Coconut Grove Fire
Coconut Grove Fire
The headline of the Boston Globe said it best, “Nightclub Burns, Hundreds Dead!” The worst nightclub fire disaster in history occurred more than 60 years before the Station Nightclub fire in Rhode Island. On 28 November 1942, the Coconut Grove Nightclub in Boston burned to the ground, killing 492 and injuring 166.
It is believed that the fire started in the basement “Melody Lounge” section of the club, when 16-year old bus boy, Stanley Tomaszewski, lit a match in order to replace a light bulb. A fire started, fueled by artificial palm trees and crepe paper drapery. In just fifteen minutes, the entire building was engulfed in flames.
The reason so many people died in the club was because they were unable to exit the club. The two revolving doors leading into and out of the club were blocked by a mass of frantic patrons. Many of the safety features we take for granted today, such as fire sprinklers, were simply not used in the 1940’s.
In addition to the many patrons, workers, and locals, cowboy actor, Charles “Buck” Jones died in the fire. Many soldiers on military leave were among the dead, others celebrating the Holy Cross defeat of Boston College were victims of a preventable tragedy.

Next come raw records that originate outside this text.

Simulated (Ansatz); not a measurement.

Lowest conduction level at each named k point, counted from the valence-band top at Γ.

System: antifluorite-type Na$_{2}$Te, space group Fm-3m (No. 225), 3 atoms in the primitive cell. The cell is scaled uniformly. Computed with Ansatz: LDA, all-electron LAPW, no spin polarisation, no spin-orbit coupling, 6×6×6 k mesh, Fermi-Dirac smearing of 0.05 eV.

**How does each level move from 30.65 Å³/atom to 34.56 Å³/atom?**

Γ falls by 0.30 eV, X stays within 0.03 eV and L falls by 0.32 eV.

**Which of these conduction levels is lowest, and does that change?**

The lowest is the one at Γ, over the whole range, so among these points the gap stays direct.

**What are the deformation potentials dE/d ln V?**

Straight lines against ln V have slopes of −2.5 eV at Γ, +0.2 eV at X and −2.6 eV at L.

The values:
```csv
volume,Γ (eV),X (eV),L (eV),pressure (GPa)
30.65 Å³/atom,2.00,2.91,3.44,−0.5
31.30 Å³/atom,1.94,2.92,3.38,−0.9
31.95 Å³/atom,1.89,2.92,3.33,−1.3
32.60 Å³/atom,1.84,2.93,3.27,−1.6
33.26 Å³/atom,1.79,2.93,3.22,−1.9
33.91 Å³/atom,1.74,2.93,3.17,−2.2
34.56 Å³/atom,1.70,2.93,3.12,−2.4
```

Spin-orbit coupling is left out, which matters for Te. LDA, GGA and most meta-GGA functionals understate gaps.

As a result of this tragedy, officials took major steps and advancements in fire prevention and control. Occupant capacity placards, exit lights and emergency lighting were all new rules enacted as a result of the fire. Fire sprinklers, a relatively old invention from 1874, came into widespread use as a result of the Coconut Grove.
Advancements in history only come about after a catastrophic event such as the Coconut Grove Fire. This tragedy has no doubt saved millions of lives by the tough fire laws it brought about. Hopefully, history will never repeat itself, and we will all live to never see such an event again.